Prioritization Challenges: The project tasks were distributed between the four trains due to lack of full stack trains. The priority of the project tasks differed between trains due to the lack of alignment between the trains. The trains had different PI cycles, i.e., they lacked PI cadence. They did not have joint PI planning, nor joint prioritization. One of the project managers mentioned that, they need to have some kind of planning where they can continue the prioritization or have some common prioritization session. While some other interviewees hoped for a portfolio layer to have continuity in the prioritization and to make sure the related tasks have the same priority between the trains.

For example, if project tasks were allocated between two trains, a task in train one is prioritized as one and in train two a related task as ten. If there is a delay, then the train two may move the task to the next PI, which causes a delay in the delivery of the project, which has a strict deadline. This also created additional coordination overhead between the trains to ensure the other tasks related to a certain priority, e.g., “one”, also have the same priority “one” between all four trains.

Challenges Due to Dependencies. External Dependencies: The tasks and features done in trains had several dependencies to the organizational units external to the trains. Many interviewees reported that every task or feature that was supposed to be delivered by a release train had lots of dependencies outside the trains. Additionally, the organization had separated the operations (Ops) and testing from the release trains by forming separate centers of excellence (CoE) for DevOps and Testing. This created further delays and dependencies between the trains and CoEs.

The organization found it impossible to form full stack trains by having all the competencies and people working full-time for the trains also from the external units. These dependencies between the trains and external units caused a lot of delays to the deliveries.

Inter-train Dependencies: The train design still had the old silo structure, i.e., the trains were responsible only for their own silo. The front-end and the back-end work was distributed between two different trains. Most tasks required data from the back-end to change something in the front end. This caused a lot of dependencies and coordination needs between the trains and finishing a task during the same period was challenging.

Many people argued these dependencies between the tasks were already present while running the projects, but there were project managers to coordinate the dependencies. After SAFe, the coordination of dependencies was pushed down to the team level. Teams were good at identifying the dependencies, but they were not good at acting on them. The project managers, who were not part of trains, were trying to coordinate between the trains, even though the teams should coordinate themselves according to agile and SAFe.

figure g

Some of the interviewees, especially at the team level, expressed the need to bring in the portfolio and large solution layers to deal with the coordination between the ARTs. At the end of our study period, the coaches were planning the portfolio layer.

5 Discussion

5.1 RQ1: How Did the Release Train Formation Proceed at the Case Organization?

The SAFe transformation was initiated by launching a pilot with the teams that already had experience with agile practices. The SAFe implementation road-map [13, 31] does not explicitly mention piloting as a starting point for the SAFe transition. However, it recommends the organizations to “pick up one value stream and one ART” and then, suggests to make a preliminary implementation plan for launching the next successive ARTs [31]. The same scenario was observed in our case, as they started with a pilot and then launched three more new ARTs. Several such instances of starting a pilot were identified in the literature [32,33,34,35,36,37].

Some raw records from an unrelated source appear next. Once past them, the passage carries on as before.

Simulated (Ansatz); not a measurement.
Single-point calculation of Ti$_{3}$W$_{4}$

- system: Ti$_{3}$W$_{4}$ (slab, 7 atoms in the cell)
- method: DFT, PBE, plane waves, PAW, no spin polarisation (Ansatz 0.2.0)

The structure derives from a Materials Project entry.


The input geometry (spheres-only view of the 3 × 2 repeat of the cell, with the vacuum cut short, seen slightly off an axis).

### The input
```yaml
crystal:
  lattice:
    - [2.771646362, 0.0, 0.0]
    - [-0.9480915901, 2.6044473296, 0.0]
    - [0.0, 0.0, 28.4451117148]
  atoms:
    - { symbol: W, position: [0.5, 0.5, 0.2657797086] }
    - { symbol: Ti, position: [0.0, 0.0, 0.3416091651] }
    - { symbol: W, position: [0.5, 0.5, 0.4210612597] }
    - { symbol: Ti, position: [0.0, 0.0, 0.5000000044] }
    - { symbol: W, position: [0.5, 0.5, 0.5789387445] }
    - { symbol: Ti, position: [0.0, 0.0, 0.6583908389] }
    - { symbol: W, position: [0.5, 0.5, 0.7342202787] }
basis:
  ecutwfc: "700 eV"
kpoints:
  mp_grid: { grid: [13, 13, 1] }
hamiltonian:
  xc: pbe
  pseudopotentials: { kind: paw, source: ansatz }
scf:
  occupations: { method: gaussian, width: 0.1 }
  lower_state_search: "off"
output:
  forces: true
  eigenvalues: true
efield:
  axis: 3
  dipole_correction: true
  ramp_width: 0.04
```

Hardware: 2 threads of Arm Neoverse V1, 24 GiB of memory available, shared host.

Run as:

After the success of the pilot, the organization was not ready for a radical and organization-wide restructuring for launching the new release trains that would be based on value streams. Instead, the old silo structure was retained to gain political acceptance for the transformation. Thus, an organic way of forming the release trains was initiated without having “rigid value streams” in the beginning, but planning to change the trains gradually towards real value streams. Likewise, several organizations in the existing literature struggled to identify the right value streams [14, 21, 26].

The road-map says [13] breezing or attempting a shortcut for identifying value streams is considered as “putting your foot on the brake at the same time you are trying to accelerate” [10]. This statement seems to be true within our case, as several challenges arose due to compromising for the train structure by designing them around silos instead of value streams. However, this compromise helped, according to our interviewees, the organization to gain acceptance for the transformation and to get more business resources into trains, which might not have happened by aiming for rigid value streams. This case adopted several innovative approaches for designing the teams for next three trains, such as design workshops and Lego workshops. We could not find detailed information on experiences of forming ARTs and teams in the existing literature.

5.2 RQ2: What Were the Challenges of Forming Release Trains at the Case Organization?

The case organization retained its old silo structure even after forming the release trains, due to political struggles and the desire to avoid big restructuring. Managing dependencies between the four silo based release trains was a significant challenge, which created coordination overhead. The same was reflected in [27], regarding managing the cross-team dependencies across release trains. Additionally, several other cases of adopting agile at scale reflected challenges with cross-team dependencies [1].

Our case struggled with complex projects that were hamstrung with deadlines and large tasks, as existing projects continued and their tasks were just distributed to different trains. Project managers continued their work, but did not have a say in the prioritization of the tasks distributed to different trains. We did not find similar cases from the literature.

5.3 Limitations

We identified the following threats to validity [28].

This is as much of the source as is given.